280 P. 807 | Okla. | 1929
A writ of certiorari was awarded petitioner, who seeks to avoid an order of the county superintendent of Tulsa county, approved on appeal, by the board of county commissioners of Tulsa county, abolishing and dissolving common school district No. 9 and attaching the territory comprising said district to independent school district No. 22 (city of Tulsa) and independent school district No. 27 (town of Jenks), both located within Tulsa county.
The petitioner contends: (1) Said orders were void for want of jurisdiction in that no proper petition was filed by the qualified electors of the territory affected, to invoke the jurisdiction of the county superintendent or board of county commissioners; and (2) that the orders as made exceed the jurisdiction of those officers so acting.

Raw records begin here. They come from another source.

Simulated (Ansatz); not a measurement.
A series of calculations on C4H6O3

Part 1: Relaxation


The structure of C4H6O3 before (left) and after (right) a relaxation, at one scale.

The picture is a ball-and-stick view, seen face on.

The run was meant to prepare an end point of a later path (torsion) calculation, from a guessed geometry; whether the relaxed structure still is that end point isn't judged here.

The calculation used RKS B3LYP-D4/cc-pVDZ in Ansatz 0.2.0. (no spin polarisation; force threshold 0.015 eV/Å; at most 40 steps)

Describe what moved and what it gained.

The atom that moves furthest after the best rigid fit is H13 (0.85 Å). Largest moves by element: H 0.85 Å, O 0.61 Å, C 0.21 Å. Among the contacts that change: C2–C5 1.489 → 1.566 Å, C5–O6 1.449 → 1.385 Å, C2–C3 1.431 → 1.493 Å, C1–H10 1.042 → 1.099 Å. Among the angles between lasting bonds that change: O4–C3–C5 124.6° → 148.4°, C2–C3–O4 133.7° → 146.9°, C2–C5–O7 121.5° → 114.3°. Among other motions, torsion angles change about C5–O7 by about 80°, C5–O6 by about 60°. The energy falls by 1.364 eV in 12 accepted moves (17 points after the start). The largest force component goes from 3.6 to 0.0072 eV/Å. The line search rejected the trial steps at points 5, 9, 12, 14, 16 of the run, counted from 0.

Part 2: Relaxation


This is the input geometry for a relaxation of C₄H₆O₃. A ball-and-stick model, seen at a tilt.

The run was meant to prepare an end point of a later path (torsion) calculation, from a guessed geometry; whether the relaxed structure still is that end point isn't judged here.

The records are now presented, showing that on August 31, 1928, petitions signed by a majority of the qualified electors of school district No. 9 were presented to Honorable A. G. Bowles, county superintendent of Tulsa county, requesting that the territory embraced within school district No. 9 be by said official annexed to adjacent independent school districts in the particulars as they, by the order complained of, were subsequently annexed.
The records further show that this matter of dissolution and annexation of the territory embraced in school district No. 9 was appealed to the board of county commissioners of Tulsa county, heard by them, and on September 12, 1928, affirmed.
It is stipulated in the record that the portion of school district No. 9 attached to independent district No. 22 (Tulsa) contains 52 per cent. of the taxable value of the district and that portion attached to independent district No. 27 (Jenks) contains 48 per cent. of the taxable value of the school district disorganized.
These proceedings were instituted under the provisions of section 10405, C. O. S. 1921, which, in part, reads as follows:
"Territory outside the limit of any city or town within an independent district may be added to or detached from such city or town for school purposes upon petition to the county superintendent of public instruction by a majority of the qualified electors of the territory desiring to be attached to or detached from such city or town, and if he deem it proper and to the best interest of the school of such city or town, he shall issue an order attaching such territory to or detaching such territory from such city or town for school purposes, * * * and provided, further, that the boundary of any district shall not be changed in annexing territory to an independent district, or to a city or town, constituting an independent district, so that the assessed valuation of the original district shall be reduced more than five per cent. of the assessed valuation."
Under the circumstances here involved, the filing of a petition with the county superintendent, signed by a majority of the qualified electors of the territory sought to be annexed, is jurisdictional. State ex rel. Riley v. City of Lawton,
It is contended that the petition here presented is void and insufficient, "in that said petitioners residing in the area annexed to independent school district 22 (if any in fact reside therein) petitioned that other territory in which they did not reside be annexed to independent district 27, which they had no right to do. The same thing may be said of those petitioners, if any, who resided in the area annexed to independent district 27 and petitioned for the annexation to independent district 22 of territory in which they did not reside" (brief of pet. p. 5).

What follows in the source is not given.